In Indifference to Difference, Menon flirts wonderfully through the various registers of difference, indifference, and universalism to offer a concrete articulation of what is at stake in modern identity politics, the way it opposes (or, in her view, actually does not oppose) Enlightenment thinking. Menon's claims, at their core, are quite simple. In short, Menon argues that there are no particularities that are self-identical. To put it another way, whatever ways a person is particular, their class status, gender, race, ethnicity, none of those particularities are indicative of who the person is. In a sense, this seems quite simple. After all, one of the hallmarks of liberalism is the argument that one should not be unduly prejudiced against various individuals based on their "group membership," based on these various particularities. And yet, liberalism also incites the thought process that the truth about an individual, at their core, is revealed through these particularities. Women are women because they possess some unique quality of womanness. So on, and so forth. Menon argues this is not so by way of queer universalism.

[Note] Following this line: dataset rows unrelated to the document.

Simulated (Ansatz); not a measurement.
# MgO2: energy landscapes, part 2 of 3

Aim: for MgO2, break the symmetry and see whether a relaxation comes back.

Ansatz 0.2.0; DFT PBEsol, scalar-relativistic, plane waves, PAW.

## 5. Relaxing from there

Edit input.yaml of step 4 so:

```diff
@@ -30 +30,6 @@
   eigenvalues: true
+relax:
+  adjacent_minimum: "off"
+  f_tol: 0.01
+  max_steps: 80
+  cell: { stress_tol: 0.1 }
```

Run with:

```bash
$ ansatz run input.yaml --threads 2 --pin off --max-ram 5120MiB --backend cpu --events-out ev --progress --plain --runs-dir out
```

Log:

Her articulation of queer universalism is founded on the Badiousian notion of universalism in opposition to Enlightenment Universalism with a capital U. She deftly weaves notions of Badiou's universal and event with Lee Edelman's notion of queerness as something other than the identity categories Menon so disparages.

Menon's argument turns on the notion of desire. Her talent is the weaving of psychoanalytic thinking (through her references to desire), Marxism, and literary analysis. This is a text that attests to its indebtedness to Badiou and Edelman, but leaves the core assumptions it shares with Marx, Freud, and Lacan to be picked up by the reader. She turns to Marx in her introduction for the powerful example of the classless revolution. The proletariat, in Marx's view, must abolish all classes and thus itself for a true revolution. This type of praxis is how Menon argues any kind of project with a feminist or racial justice agenda should proceed; questioning the very assumptions about these classificatory mechanisms rather than simply asking to be granted better representation or more institutional power.

Menon's argument can be largely distilled from her introduction and her coda, but she takes great pains in showing rather than telling in her main three chapters. Going through the work of Yinka Shonibare, Shakespeare, and analyzing Dastongi, the b-side to Menon's argument is that concerns about identity's fluidity transcend time and place. Each example she pulls supports aspects of her argument with precision.

The virtuoso readings of the various texts at issue here are complimented by a capacious understanding of various types of political ideology. In her incisive takedown of liberalism Menon writes, "indifference must not be watered down to an anodyne liberalism that insists one can be whatever one 'chooses' to be. Instead, theorizing the queer event allows us to foreground the structural nature of indifference rather than making it only an option for individuals either to accept or decline" (22). Menon points out that liberal-humanist identity politics (that endorse a knowable truth based on an individual's socially legible particularities) are actually compatible with the Enlightenment Universalism they claim to reject. Menon writes, "The current triumph of partitioned particularity is Universalist in the Enlightenment sense of the term—it is one difference pretending to be absolute. Indeed, it believes completely that the idea of identitarian difference itself is universal. Such a notion of universalism is entirely compatible with our current obsession with particularity, since both assume that a particular can be made into an ontological whole. However, universalism in the Badiousian sense focuses on the inability of any particularity to ascend to the level of a universal. Instead, universalism names the impossibility of having any particular assume ontological wholeness" (126). What is clever about Menon's citing of sources is the unstated argumentative point she makes — that there is empirical evidence that suggests that desire in its un/predictable movement (always moving, never knowing where it will end up) is a universal that obliterates the possibility of a fundamental identity formation from anywhere, let alone one's socially legible particularities.

Menon's text is a wonder and precisely needed in this moment. I can only hope its wisdom expands beyond academic circulation.